The following are general layer blends.
Pass Through: When a folder is selected, the Pass Through blending mode treats all the layers within a group to behave separately as if they were individual layers.
Normal: “Normal” is the default blending mode. Your layer will cover the layer directly below it without any effect applied to it. You can, of course, reduce the opacity of the layer to reveal the layer below.
Dissolve: The Dissolve blending mode will not blend any layers. Instead, it only selects certain areas of the top and bottom layer to show, based on the opacity.
The following will darken your layer.
Darken: The Darken blending mode compares the base color of the layer and the blend colors and keeps the darkest of the two layers.

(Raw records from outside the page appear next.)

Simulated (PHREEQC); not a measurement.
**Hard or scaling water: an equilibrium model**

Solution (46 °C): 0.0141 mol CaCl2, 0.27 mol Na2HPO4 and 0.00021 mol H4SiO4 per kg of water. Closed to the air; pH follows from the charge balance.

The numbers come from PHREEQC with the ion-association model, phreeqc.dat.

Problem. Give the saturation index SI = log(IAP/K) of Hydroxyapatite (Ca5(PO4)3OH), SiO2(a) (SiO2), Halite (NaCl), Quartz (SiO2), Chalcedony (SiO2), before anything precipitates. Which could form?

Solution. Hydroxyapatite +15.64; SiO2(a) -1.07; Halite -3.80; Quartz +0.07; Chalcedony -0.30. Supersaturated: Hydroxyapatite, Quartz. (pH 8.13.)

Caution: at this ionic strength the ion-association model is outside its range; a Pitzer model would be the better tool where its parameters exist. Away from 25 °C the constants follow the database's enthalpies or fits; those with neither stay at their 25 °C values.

Multiply: The Multiply blending mode multiplies the luminosity of the base color by the blend color. This will make your layer darker, creating shadows and increasing depth.
Color Burn: The Color Burn blending mode increases the contrast between the base layer and the blend colors, giving you highly saturated mid-tones and reduced highlights. This will darken your image.
Linear Burn: The Linear Burn blending mode decreases the brightness of the base layer color based on the value of the blend color. This results in a layer that is darker than the Multiply mode, but less saturated than Color Burn mode. Linear Burn produces the most contrast in darker colors.
Darker Color: The Darker Color blending mode does not blend pixels. It only compares the base layer and blend colors and keeps the darkest of the two. This is not like the Darken mode as it does not actually blend the two layers.
The following will lighten your layer.
Lighten: The Lighten blending mode compares the base color of the layer and the blend colors and keeps the lightest of the two layers.
Screen: The Screen blending mode, will make the black part of your layer have zero change and accentuate the brighter colors. This will result in a layer that's color is always a brighter color. Screen is a great mode for brightening images or creating highlights.
Color Dodge: The Color Dodge blending mode decreases the contrast between the base layer and blend colors. This effect saturates the mid-tones and increases the highlights. The effect brightens up your layer.
Lighter Color: The Lighter Color blending mode does not blend layers. It only compares the base layer and blend colors, keeping the brightest of the two.
The following will create contrast in your layer.
Overlay: The Overlay Blending mode will either bring out or mute your colors.
Soft Light: The Soft Light blending mode subtlely applies either a darkening or lightening effect on your layer. Like Overlay, only not as drastic.
Hard Light: The Hard Light blending mode combines the effect of the Multiply and Screen blending modes. It uses the brightness values of the layer to determine its effect. The end result tends to be extremely drastic. So, in most instances, you will have to reduce the opacity for the best result.
Vivid Light: The Vivid Light blending mode makes anything that is darker than gray darker, and anything that is lighter than gray lighter. You will want to keep the opacity at 100% for this one.
Linear Light: The Linear Light blending mode combines Linear Dodge for the lighter colors and a Linear Burn for the darker colors.
Pin Light: The Pin Light blending mode combines the Darken and Lighten blending modes at the same time. It completely removes all the mid-tones and can result in blotchy patches in your layer.
Hard Mix: The Hard Mix blending mode keeps only the black, white, red, green blue, cyan, magenta, or yellow colors. This will drastically change your layer, but you can use opacity and fill to reduce the effect.
Difference: The Difference blending mode does not really change the black and dark areas of the layer, Instead it takes the lighter tones and inverts the colors.
Exclusion: The Exclusion blending mode does almost the same thing that Difference does. However, the white inverts the base layer color values, while the black produces no change.
Subtract: The Subtract blending mode removes color values from the base layer. This mode will dramatically darken colors by subtracting the brightness of each pixel.
Divide: The Divide blending mode adds color values from the base layer. So, this will lighten dark areas of your layer, while not changing any white in your layer. This effect could whitewash your whole layer, so keep this in mind when using this blending mode.
Hue: The Hue blending mode keeps the brightness and saturation of the base layer while adopting the hue that you choose.
Saturation: The Saturation blending mode keeps the brightness and hue of the base layer while adopting the saturation of the top blend layer. In this way, you can change the whole top layer black-and-white and turn the image into grayscale because none of the colors in the brightness layer have saturation.
Color: The Color Blending Mode keeps the brightness of the base layer while adopting the hue and saturation of the top blend layer. Use this blending mode for coloring monochromatic images.
Luminosity: The Luminosity blending mode keeps the hue and saturation of the base layer while adopting the luminosity, or brightness, of the top blend layer.